23rd June 2008 Print
The cost of living crisis gripping the UK means taxpayers earning less than 5.4 per cent on their taxable savings are losing money.

Research by price comparison site moneysupermarket.com shows there are 487 savings and current accounts on offer paying less than 5.4 per cent, meaning more and more people are falling further behind financially.

Kevin Mountford, head of savings at moneysupermarket.com, said: "With the Government struggling to control the cost of living, it needs to start seriously thinking about abolishing the tax on savings.

"With the retail price index at 4.3 per cent, a standard rate taxpayer needs to be getting 5.4 per cent on their taxable savings to break even."

Even tax-free accounts are finding it tough to keep pace with inflation, with 44 ISA accounts paying less than 4.3 per cent.

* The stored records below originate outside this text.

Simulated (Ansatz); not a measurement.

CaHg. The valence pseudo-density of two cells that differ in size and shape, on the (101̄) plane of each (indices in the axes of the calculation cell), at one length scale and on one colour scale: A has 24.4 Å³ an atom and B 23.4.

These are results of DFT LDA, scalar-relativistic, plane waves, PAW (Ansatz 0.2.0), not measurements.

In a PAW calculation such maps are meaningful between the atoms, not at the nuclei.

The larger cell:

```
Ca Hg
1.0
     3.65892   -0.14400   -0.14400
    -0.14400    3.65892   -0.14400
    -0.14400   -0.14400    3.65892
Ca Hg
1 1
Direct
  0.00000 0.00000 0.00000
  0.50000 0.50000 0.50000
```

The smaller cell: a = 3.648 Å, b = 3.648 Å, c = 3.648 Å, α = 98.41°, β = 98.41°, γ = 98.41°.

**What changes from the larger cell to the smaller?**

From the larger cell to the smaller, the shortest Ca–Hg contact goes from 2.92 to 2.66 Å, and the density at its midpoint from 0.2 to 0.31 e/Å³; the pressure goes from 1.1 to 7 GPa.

Kevin Mountford added: "National Savings & Investments recently increased its savings rates by up to 0.75 per cent but, on the whole, this still didn't cut the mustard for savers.

"NS&I's index-linked three and five-year savings certificates pay a tax free amount of the RPI plus one per cent, but its other accounts really struggle. Its Guaranteed Income Bonds, for example, only pay 3.72 per cent after standard tax is taken out.

"Savers, especially those paying the higher rate of tax, should make sure they take full advantage of their annual £3,600 ISA allowance if they want to inflation proof their finances.

"People who are lucky enough to have some money left over at the end of each month should consider the Alliance & Leicester or Halifax regular savers, which pay 12 and 10 per cent respectively."